England could be playing for the future of head coach Matthew Mott in the final weeks of this disastrous World Cup campaign… he has credit in the bank but it is vanishing quickly

England enter the final fortnight of their horrendous World Cup campaign playing not just for pride and Champions Trophy qualification, but maybe too for the future of head coach Matthew Mott.

Comments by former captain Eoin Morgan before Sunday’s 100-run mauling by India in Lucknow have been interpreted as code for a rift in England’s dressing-room, and led to Mott’s insistence after the match that he was presiding over a happy camp.

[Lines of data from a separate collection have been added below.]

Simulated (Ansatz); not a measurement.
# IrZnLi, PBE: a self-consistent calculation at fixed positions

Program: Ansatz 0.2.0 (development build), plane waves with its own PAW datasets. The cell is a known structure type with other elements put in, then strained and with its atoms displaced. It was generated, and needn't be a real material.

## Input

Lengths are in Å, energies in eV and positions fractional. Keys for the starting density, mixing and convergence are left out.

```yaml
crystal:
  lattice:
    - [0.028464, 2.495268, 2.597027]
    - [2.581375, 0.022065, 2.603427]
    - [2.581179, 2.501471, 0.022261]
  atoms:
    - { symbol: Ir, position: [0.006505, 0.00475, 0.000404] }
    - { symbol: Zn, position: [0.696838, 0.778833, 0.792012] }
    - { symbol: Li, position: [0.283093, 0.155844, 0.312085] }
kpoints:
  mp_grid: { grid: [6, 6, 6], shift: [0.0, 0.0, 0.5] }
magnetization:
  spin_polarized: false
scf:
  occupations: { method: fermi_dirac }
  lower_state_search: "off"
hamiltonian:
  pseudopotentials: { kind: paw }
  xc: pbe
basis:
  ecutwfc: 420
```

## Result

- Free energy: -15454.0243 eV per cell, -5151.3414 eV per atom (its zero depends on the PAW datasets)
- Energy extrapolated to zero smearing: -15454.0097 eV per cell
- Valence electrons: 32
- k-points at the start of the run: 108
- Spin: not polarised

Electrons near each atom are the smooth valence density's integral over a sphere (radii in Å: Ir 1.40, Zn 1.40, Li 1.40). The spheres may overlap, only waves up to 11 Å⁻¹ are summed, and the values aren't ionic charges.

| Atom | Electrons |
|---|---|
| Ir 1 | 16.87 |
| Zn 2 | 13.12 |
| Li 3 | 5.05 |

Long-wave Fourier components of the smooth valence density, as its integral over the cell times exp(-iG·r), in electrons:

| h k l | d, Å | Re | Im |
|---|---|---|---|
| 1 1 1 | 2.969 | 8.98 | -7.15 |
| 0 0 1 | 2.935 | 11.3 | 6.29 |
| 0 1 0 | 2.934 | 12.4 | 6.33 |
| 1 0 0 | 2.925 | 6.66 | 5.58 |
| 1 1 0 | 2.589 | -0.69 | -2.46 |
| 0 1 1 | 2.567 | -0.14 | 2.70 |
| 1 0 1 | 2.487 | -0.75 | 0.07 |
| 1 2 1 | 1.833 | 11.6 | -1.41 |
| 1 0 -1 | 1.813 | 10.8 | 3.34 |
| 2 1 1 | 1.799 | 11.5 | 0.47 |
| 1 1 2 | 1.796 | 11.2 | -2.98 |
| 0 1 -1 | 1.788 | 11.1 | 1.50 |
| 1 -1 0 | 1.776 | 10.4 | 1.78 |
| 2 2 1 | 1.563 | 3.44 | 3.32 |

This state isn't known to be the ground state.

But Mail Sport understands that Morgan’s dismay stems from England’s departure from the kind of clear gameplan that helped his own 50-over team win the World Cup four years ago, and has since transformed the fortunes of the Test side under Ben Stokes and Brendon McCullum.

Morgan, who has been in India working as a commentator and exchanged pleasantries with Mott when they bumped into each other at Lucknow airport on Monday, had scoffed at claims that England’s malfunctioning title defence was a result of everyone losing form at the same time.

But it was a subsequent comment – ‘I think there’s something else going on’ – that set the ball rolling, and encouraged speculation that Morgan, who remains close to white-ball captain Jos Buttler, knows more than he is letting on.

England may be playing for the future of head coach Matthew Mott over the next two weeks

And, after the India game, he reiterated his belief that a team as talented as England should be in the position they now find themselves: ‘If you had told me on the flight over that England would be sitting bottom of the tournament, I’d have laughed in your face.’

During his own time in charge, Morgan never wavered in his public pronouncements: England would keep attacking, regardless of the criticism.

McCullum, too, held the Bazball line during the Ashes, saying after England went 2-0 down at Lord’s that ‘3-2 has a nice ring to it’. But for rain in Manchester, he might have got his wish.

Mott has credit in the bank after his part in England’s T20 World Cup win in Australia last winter. But that credit is vanishing quickly in India, where he has been unable to explain the reversal in English fortunes, and repeatedly emphasised his players’ loss of confidence.

England's attempt to retain their World Cup trophy could not have gone much worse

England’s attempt to retain their World Cup trophy could not have gone much worse 

It is a window into their soul that Morgan would never have countenanced, and McCullum would regard as anathema. It has also been music to opponents’ ears, with ever-more dreadful consequences for English hopes.

Worse, perhaps, the notion has taken hold in the dressing-room. ‘Losing doesn’t really breed confidence,’ said all-rounder Liam Livingstone after the India defeat, ‘and we’re all just lacking a bit of confidence at the moment.’

The apparent helplessness of the management to stop the rot has been mirrored by the repeated insistence that there is no ‘golden bullet’, or ‘silver bullet’, or even ‘magic bullet’. Buttler suggested in Lucknow that he wanted ‘answers on a postcard’. The lack of authority is reflected by the hollowness of the cliches.

The players, of course, must take their share of responsibility for what is turning into the worse title defence by a reigning champion in any sport.

Joe Root is averaging 29 (and only four from his last four innings), Jonny Bairstow 23, Stokes 16, Moeen Ali 13 and Livingstone 11. Harry Brook, who is averaging 32, has been ignored for the last two games.

And apart from Reece Topley, who has gone home with a broken finger, and David Willey, who has fire in his belly after becoming the only squad member not to secure a central contract, the bowling has been mainly anodyne.

England can yet salvage something from the wreckage if they win at least two of their remaining three games – against Australia, the Netherlands and Pakistan – and achieve the top-eight finish that would guarantee them a place at the Champions Trophy in Pakistan in 2025.

But it’s a pretty low bar. And the inability of Mott and Buttler to recreate anything like the environment that has made England double world champions – to say nothing of the Test revolution – has raised the question of whether their double act will still be in place in two years’ time anyway.

A strong conclusion to the World Cup may strengthen Mott’s hand, and allow him the chance to rebuild the 50-over team in time for the 2027 tournament in southern Africa.

Yet if England continue to perform so feebly, managing director Rob Key will have no choice but to scrutinise the coach’s role in the debacle. If he feels a change of direction is necessary, there is a candidate who understands how to make a white-ball team tick, and still cares passionately about England’s fortunes: Eoin Morgan.